Italy has effectively suspended a treaty with Libya that includes a nonaggression clause, amid turmoil in the North African nation, the foreign minister said Sunday.

The suspension removes a possible obstacle to Rome taking part in any peacekeeping operations in its former colony, or allowing the use of its military bases.

"We signed the friendship treaty with a state, but when the counterpart no longer exists — in this case the Libyan state — the treaty cannot be applied," Foreign Minister Franco Frattini said in comments to Sky Italia. "The de facto suspension of this treaty, even without declaring it, is already a reality."

In 2008, Libyan leader Moammar Gadhafi and Italian Premier Silvio Berlusconi signed the friendship treaty that included a pledge by Rome to pay Libya US$5 billion as compensation for its 30-year colonial rule. Libya in return promised to help Italy crack down on illegal immigrants.
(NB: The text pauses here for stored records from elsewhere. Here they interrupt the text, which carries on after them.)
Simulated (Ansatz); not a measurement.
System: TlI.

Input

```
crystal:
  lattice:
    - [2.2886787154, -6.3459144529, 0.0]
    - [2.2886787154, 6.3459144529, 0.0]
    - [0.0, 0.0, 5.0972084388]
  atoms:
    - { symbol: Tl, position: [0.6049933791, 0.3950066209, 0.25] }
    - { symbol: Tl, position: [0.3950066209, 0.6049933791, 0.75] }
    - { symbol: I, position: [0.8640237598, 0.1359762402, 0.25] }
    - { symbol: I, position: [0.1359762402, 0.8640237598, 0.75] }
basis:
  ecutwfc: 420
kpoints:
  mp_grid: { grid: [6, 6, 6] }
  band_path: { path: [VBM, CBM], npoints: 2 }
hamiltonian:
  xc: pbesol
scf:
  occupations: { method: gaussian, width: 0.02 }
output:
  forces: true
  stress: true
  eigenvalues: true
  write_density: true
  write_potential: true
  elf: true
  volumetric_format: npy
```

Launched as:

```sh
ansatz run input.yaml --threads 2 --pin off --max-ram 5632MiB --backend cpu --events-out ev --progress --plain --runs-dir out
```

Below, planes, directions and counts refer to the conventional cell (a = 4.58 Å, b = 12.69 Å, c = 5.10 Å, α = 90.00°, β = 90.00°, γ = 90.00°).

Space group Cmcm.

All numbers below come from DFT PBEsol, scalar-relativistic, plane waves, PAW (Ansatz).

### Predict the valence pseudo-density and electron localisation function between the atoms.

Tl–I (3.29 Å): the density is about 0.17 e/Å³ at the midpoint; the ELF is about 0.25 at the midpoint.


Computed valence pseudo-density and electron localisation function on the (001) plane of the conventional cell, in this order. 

One of the provisions in the treaty states that the parties commit themselves "not to resort to threatening or using violence." Another provision included a pledge by Italy neither to use nor allow others to use its territory in any hostile act against Libya.

There are several U.S. and NATO bases in Italy, and the U.S. 6th Fleet is based near Naples. After the treaty was signed, NATO sought clarification from Rome, and Frattini had to reassure allies at the time that multilateral international treaties that Rome was party to would stand.

Libya and Italy, whose islands are just a few hundred miles (kilometers) away from Libya's coast, have enjoyed warm ties recently and strong business interests, with Berlusconi and Gadhafi exchanging frequent visits.

As the protests in Libya spread and Gadhafi was accused of using excessive force against his people, Rome stepped up its condemnation of the regime's brutal crackdown.

Frattini welcomed a U.N. Security Council's decision Saturday to impose sanctions against Gadhafi's regime. He said that imposing a no-fly zone over Libya — which council members did not consider — remains an "important" option. But he added that further reflection was needed as such an option would significantly escalate the level of international community's intervention.